I've come to the conclusion that a big reason for this is most of them are here on H-1B visas and they're kind of stuck as slaves until their green cards are issued. If they lose their jobs and cannot find more work within 30-60 days, they'll frequently get sent home. The contracting companies they work for tell them they'll guarantee them "bench time" between gigs, but in reality these places don't keep anybody on the bench for more than 2 months -- they'll cut them loose if they cannot place them within that time-frame.

But I cannot explain why it is that this same kind of attitude seems prevelant even when they're working in their home countries. There can be problems that they see and they simply won't speak up. So the project can slowly slide down the toilet, everybody on the dev team knows it, yet nobody talks about it until the shit hits the fan and you threaten to cut them ALL loose. THEN they start to make suggestions, but at that point it's usually way too late because there's too much re-work needed.
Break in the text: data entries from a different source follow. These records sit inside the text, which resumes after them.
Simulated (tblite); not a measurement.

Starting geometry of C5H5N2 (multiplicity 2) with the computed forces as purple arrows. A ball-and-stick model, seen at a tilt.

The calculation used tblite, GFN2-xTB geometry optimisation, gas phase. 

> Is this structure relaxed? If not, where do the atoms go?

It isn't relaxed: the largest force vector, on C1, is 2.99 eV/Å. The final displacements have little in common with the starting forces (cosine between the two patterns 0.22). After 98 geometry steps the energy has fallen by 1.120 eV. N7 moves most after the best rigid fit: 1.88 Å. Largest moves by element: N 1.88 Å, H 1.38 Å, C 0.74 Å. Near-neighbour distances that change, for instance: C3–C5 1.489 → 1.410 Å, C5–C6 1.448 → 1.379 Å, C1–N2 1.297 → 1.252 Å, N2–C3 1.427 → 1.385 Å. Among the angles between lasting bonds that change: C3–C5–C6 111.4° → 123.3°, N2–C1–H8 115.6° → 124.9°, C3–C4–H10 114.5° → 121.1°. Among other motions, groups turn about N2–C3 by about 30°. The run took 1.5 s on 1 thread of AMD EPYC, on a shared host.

When it comes to software development, you need to hold an attitude like, "fail fast, fail often". And don't cover it up, but plow on through it. Too many developers are afraid to discuss questions for fear of looking less skilled than they pretend to be (which, in fact, an awful lot of them are!).

If you're outsourcing a software project, you damn well better be a pretty good project manager and know how to deal with software dev teams! If you're not, then hire one locally. Do NOT expect to succeed by handing some vague specs to some guy in India who's promised to deliver on-time and under-budget from his team of exceptional programmers. He's just another used-car salesman trying to bring in work for his scrappy team of programmers, many of whom are probably learning on the job.
Gopi Mattel
5
0
Gopi Mattel Advisor
Director, Chennai Area at The Founder Institute
Really no company whether local or out-sourced can sustain themselves by 'ripping off' customers. I am going to assume that OP at a minimum does reference checks. If the reference checks are valid, then I would presume at least in those cases the customers were not 'ripped off'. I agree with @michael brill that the customer should take equal responsibility in doing a successful project and not just blame the vendor.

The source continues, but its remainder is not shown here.